The Demand and the Supply of Increased Efficiency in the Negro Ministry / The American Negro Academy. Occasional Papers No. 13
In the discussion of this subject I fully recognize the opportunity men have to serve God in any honorable vocation. The Christian lawyer or physician is called of God as truly as a minister. Such men are putting the emphasis on service and not on getting. The condition confronting us is alarming and this warrants the earnest plea in this paper for a greater number of efficient ministers.
This is probably the most important question confronting the colored people to-day. After all, a race or a nation is measured by its religion, and the greatest fact about a people is its religion. The efficiency of a nation depends in a large degree upon the character of its religious principles. When the good Queen Victoria was asked what made her realm so great, it was expected that she might point to her well-equipped navy or her efficient army, but she modestly held up a little book, called the Bible, and said: “By adhering to the principles contained in this Book, greatness has come to Great Britain.” China is what she is to-day because she adheres to certain principles taught by her religious teachers, and Africa is still in darkness because led by blind, superstitious, religious teachers.

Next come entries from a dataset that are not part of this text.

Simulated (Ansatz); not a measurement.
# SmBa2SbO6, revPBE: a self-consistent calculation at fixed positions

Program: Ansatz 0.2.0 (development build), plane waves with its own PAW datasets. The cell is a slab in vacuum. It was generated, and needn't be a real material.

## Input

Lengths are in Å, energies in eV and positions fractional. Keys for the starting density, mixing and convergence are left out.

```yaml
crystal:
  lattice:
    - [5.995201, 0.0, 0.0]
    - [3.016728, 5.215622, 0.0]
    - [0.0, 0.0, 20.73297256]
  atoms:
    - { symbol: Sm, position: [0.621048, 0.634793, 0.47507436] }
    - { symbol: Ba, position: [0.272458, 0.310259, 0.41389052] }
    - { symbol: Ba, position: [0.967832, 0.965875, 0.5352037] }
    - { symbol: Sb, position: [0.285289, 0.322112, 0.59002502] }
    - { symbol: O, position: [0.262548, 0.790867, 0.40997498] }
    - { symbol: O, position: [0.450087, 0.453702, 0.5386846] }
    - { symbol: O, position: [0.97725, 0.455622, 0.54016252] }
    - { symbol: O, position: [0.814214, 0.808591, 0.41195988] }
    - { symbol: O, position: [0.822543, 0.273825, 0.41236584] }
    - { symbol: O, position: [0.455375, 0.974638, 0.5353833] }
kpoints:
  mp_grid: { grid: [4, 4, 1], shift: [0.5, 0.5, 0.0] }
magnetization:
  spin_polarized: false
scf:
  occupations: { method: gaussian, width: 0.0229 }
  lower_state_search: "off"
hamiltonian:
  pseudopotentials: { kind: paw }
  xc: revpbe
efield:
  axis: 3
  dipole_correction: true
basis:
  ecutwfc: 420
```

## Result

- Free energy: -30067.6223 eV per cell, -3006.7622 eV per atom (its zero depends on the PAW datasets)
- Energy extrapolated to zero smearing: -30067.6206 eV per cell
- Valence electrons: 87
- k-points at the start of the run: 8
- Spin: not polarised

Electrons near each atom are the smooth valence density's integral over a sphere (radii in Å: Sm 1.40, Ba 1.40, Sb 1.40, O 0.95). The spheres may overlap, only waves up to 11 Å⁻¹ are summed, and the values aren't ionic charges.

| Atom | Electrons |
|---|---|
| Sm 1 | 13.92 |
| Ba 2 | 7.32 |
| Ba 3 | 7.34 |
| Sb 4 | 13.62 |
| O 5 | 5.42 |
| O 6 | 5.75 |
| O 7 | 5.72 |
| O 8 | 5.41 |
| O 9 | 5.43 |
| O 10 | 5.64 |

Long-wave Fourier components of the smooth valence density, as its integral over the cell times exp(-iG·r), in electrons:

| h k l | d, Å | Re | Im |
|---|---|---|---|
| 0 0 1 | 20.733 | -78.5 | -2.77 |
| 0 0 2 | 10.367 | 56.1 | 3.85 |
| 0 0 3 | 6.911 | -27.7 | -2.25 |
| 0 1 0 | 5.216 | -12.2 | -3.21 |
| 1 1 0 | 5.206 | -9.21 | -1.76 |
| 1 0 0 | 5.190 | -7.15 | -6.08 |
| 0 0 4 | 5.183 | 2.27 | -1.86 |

In a larger sense than many people are willing to give credit the Negro minister has been responsible for the progress of our race and is also responsible for much that cannot be counted as progress, for no other single class of individuals has had, and still has, so large and far-reaching an influence as our ministers. You have only to go to a community where there is a well-trained, honorable, upright, and efficient minister to see the marked improvement among the people along every line. On the other hand, when you find a community where there is an immoral, ignorant minister, wielding a large influence, you will find a community that is full of despair.
It is pleasant to read the short story written by Paul Laurence Dunbar some years ago, entitled “The Ordeal at Mt. Hope.” This story possibly gives one of the most vivid pictures of real, genuine service rendered by a man of splendid parts in a needy section of the South, bearing out the practical demonstration of the power the minister has over a community.